The detection and/or measurement information may be used to compute the equalization profile of the dialogue mode. As such, a comprehensive machine learning model that estimates speech saliency or intelligibility may be applied.

In aspects, the deep learning model is trained to calculate a level of confidence for a determined content category. For example, the deep learning model may output a measure of confidence that the content is, for example, speech or not-speech. The confidence parameter may help to control aspects of changes in equalizations for the user's benefit. As an example, when the model indicates a sudden high probability, or level of confidence, that the detected sound is speech, the time constants in the ballistics in switching equalization may occur quickly, in an effort to switch to the speech mode as quickly as possible. Additionally or alternatively, in aspects, the level of confidence of a determined content category influences how much of an equalization change is implemented. As an example, if the maximum change in the center of a channel is 4 dB, and the model indicates a high level of confidence the content category is speech, the control logic may add a full 4 dB for output by the playback device. If the maximum change in the center of a channel is 4 dB, and the model indicates a low level of confidence the content category is speech, the control logic may apply less than the full 4 dB for output by the playback device. In this manner, the amount of adjustment is based, at least in part, on the confidence level of the model.
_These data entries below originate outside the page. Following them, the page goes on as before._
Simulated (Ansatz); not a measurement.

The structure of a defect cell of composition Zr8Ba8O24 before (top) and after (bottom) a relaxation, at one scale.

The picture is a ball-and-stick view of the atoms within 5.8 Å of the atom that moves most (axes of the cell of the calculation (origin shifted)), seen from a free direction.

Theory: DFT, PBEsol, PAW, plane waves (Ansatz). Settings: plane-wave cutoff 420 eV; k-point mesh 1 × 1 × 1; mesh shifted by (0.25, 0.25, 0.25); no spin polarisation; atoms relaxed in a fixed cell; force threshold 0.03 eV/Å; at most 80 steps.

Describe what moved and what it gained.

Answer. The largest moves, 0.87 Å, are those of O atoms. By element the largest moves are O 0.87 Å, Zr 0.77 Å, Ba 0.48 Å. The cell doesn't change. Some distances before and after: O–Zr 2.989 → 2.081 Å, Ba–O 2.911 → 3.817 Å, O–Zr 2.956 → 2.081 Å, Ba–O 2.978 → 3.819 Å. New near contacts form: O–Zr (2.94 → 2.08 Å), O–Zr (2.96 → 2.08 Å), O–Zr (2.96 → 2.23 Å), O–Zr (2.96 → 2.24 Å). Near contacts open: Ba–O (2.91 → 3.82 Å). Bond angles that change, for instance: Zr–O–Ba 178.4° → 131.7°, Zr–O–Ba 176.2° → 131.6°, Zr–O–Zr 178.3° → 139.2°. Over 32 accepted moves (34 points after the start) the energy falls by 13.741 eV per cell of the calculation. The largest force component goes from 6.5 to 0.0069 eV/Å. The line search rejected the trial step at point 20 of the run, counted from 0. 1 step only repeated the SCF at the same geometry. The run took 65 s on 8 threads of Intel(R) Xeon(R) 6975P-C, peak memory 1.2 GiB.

In some cases, to improve sound quality, speech clarity, and specialization, the deep learning model detects or recognizes sources in the audio signal and separates or extracts certain sources or types of content for particular output channels. For example, the speech content may be extracted from the rest of the soundtrack and played at a pair of synchronized open audio headphones. This way, surround sound is maintained enabling the user to have a clear understanding of the speech content.

In some cases, aspects of the present disclosure apply to various speakers in different surroundings, including automotive audio, portable speakers, headphones, ear buds, and the like, as described below.

FIG. 1 illustrates an example system 100 in which aspects of the present disclosure are practiced. As shown, system 100 includes one or more sound processing and playback devices 110 (e.g., a wireless audio device, such as a sound bar or a smart speaker) communicatively coupled with a source device 120 (e.g., a computing device or user device, such as a smartphone, tablet computer, or the like). One or more partner devices 112 (e.g., a portable speaker, a headset, or the like) may be available to accept pairing requests from the sound processing and playback device 110 or the source device 120. The sound processing and playback device 110 may be paired with the source device 120 and may receive content data (including audio signal) from the source device 120. The sound processing and playback device 110 may also receive content data directly from the network 130. The partner device 112 may be battery-powered portable devices suitable for mobile or privacy applications.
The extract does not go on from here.